Aussies make the most of a short break

Aussies make the most of a short break

School holidays and the Easter long weekend drive another month of stable spending growth according to CBA’s April Business Sales Indicator.

The latest Commonwealth Bank Business Sales Indicator (BSI) has found Aussies have taken advantage of the proximity of the Easter long weekend and the ANZAC Day holiday to take a break or go out and spend time with friends and family.

CBA’s BSI, a measure of economy-wide spending, rose by 0.5 per cent in trend terms in April, underpinned by spending on Amusement & Entertainment (up 1.0 per cent) and Hotels & Motels (up 0.9 per cent).

The solid growth in spending in April continued the strong above-average growth in spending in 2019, after gains of 0.6 per cent in both February and March and a 0.5 per cent increase in sales recorded in January.

“The timing of Easter and ANZAC Day prompted many Aussies to take a longer holiday break this year, and it’s helped drive continued growth in spending across the country – clearly a source of good news for the economy,” said Craig James, CommSec Chief Economist.

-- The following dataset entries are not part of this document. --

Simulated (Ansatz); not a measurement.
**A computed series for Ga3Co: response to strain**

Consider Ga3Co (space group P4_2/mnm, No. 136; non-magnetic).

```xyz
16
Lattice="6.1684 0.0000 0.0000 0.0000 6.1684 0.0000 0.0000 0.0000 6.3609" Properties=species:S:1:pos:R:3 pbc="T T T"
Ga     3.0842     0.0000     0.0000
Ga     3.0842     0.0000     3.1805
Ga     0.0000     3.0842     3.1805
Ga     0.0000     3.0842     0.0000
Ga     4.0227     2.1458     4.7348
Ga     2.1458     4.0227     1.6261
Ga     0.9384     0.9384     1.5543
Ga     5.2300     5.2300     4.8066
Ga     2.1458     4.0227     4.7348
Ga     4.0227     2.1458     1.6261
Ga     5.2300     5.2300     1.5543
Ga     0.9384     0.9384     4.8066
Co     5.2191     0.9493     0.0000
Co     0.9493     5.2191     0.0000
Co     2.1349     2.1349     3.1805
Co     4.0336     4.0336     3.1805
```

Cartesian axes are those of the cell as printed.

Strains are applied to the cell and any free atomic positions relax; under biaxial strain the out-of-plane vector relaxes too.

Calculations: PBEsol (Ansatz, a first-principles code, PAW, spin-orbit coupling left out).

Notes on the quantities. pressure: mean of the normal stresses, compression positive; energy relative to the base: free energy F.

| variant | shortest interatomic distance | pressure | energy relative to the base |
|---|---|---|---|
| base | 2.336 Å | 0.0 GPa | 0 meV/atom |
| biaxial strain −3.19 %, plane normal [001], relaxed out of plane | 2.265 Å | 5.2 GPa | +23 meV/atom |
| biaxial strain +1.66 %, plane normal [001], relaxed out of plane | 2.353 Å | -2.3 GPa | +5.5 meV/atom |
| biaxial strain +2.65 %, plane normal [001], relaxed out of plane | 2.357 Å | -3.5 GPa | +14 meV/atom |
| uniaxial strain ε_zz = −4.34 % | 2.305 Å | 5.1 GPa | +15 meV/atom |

In April, 15 of the 19 industry sectors rose in trend terms. The biggest gains in sales were recorded by Amusement & Entertainment and Utilities (both up 1.0 per cent), and Hotels & Motels up 0.9 per cent.

“With Easter falling in April this year, the economy saw a sharp lift in spending on entertainment as well as domestic accommodation. It’s good to see Aussies taking advantage of the good weather and the longer time off in order to get away or spend some time with family and friends,” said James.

Four of the 19 industries fell in April, with sales falling the most in Clothing stores (down by 0.3 per cent), and Business Services and Repair Services (both by 0.2 per cent).

“As we continue to experience an unseasonably warm Autumn, it seems that many Aussies have decided to put off updating their winter wardrobes,” said James.

Sales were stronger in April across all states and territories, except Northern Territory which was down 0.4 per cent. While the strongest growth occurred in Queensland, up 0.9 per cent, this was closely followed by Victoria and Tasmania, both up 0.8 per cent.

“Increased migration, a firmer housing market and the Easter/ANZAC Day holiday period seems to have underpinned spending in Queensland,” said James.

In annual terms, all states and territories had sales above a year ago, except Northern Territory (down 5.4 per cent). The strongest growth was in Tasmania (up 7.1 per cent) and Western Australia (up 7.0 per cent).

The BSI is obtained by tracking the value of credit and debit card transactions processed through Commonwealth Bank merchant facilities. It covers expenditure across the economy, including spending on automobiles, personal services, retail and airlines.